Scala’s type system is impressive, and yesterday one feature came in handy: converting certain classes into a common type with useful methods on it.
Say several types have a core set of characteristics, and we want to define methods based on those without modifying the original classes. In this example, various classes represent regions of a chromosome, and the common characteristics are a begin position, end position, and strand. I want to be able to ask each of these whether they contain a particular position on the chromosome.
A section of something can be efficiently represented by a case class, and methods can be added there.

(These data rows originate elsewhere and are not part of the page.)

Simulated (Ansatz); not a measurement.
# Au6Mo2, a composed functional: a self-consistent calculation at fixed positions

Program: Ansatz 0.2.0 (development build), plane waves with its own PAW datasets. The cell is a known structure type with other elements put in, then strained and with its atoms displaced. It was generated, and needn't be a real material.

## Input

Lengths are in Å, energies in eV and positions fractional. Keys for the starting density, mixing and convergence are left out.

case class Section (begin: Int, end: Int, moreInfo : Char) {
def contains(position: Int) : Boolean = { … }
}
Then when I have some other class, say a chunk, that contains the information that defines a Section:
Section(chunk.begin, chunk.end, chunk.moreInfo).contains(positionOfInterest)
But this gets verbose. I want to go straight from the Chunk to the Section without pulling individual fields. I could create a custom apply method in Section’s companion object:
object Section {
def apply(Chunk chunk) : Section = Section(chunk.begin, chunk.end, chunk.moreInfo)
}
Now:
Section(chunk).contains(positionOfInterest)
But that only works for one input class – I also want this to work for wads, hunks, etc. For a more general approach, a structural type works better:
object Section {
type T = {
def begin: Int;
def end: Ind;
def moreInfo: Char }
def apply(thing : T) : Section =
Section(thing.begin, thing.end, thing.moreInfo)
}
This apply method will convert anything with the right properties into a Section.
Section(chunk).contains(positionOfInterest)
Section(wad).contains(positionOfInterest)
Section(hunk).contains(positionOfInterest)
It would be even more fun to make the apply method implicit and start using the contains method directly on the arbitrary areas. This doesn’t work, though. Scala won’t do implicit conversions into structural types. That would get ridiculous.
Duck typing is useful this way. I feel all clever for figuring out how to do this — a common feeling among those who play with the Scala type system. However, if I have control over the source code of Chunk, Wad, and the other types I want to call contains on, the correct way to do this is with a trait:
trait Section {
def begin: Int
def end: Int
def moreInfo: Char
def contains(position: Int) : Boolean = {…}
}
Add this trait to the declaration of the classes that represent areas, and the contains method works even better. No additional code is required inside the implementing classes; they already define the abstract fields listed in the trait. Things just work.
class Chunk extends …. with Section {…}
chunk.contains(positionOfInterest)
or,
class Wad extends Section {…}
wad contains positionOfInterest
Traits are the better way to add common methods defined in terms of common fields. They give Scala more information at compile time. Now contains show up in autocompletion in the REPL or the IDE.
Therefore, use the force — I mean, duck typing — as a last resort. It’s powerful when we can’t modify class definitions, but honest, up-front static typing is better.
Style comment: the text color for \”common type\” and \”useful methods\” make the text look a lot like a link. Consider a different color/font.
\”Duck typing is useful this way. I feel all clever for figuring out how to do this — a common feeling among those who play with the Scala type system. However, if I have control over the source code of Chunk, Wad, and the other types I want to call contains on..\”But what does one do if he doesn't have control over the source code of the objects that he is trying to Duck Type? Is this possible?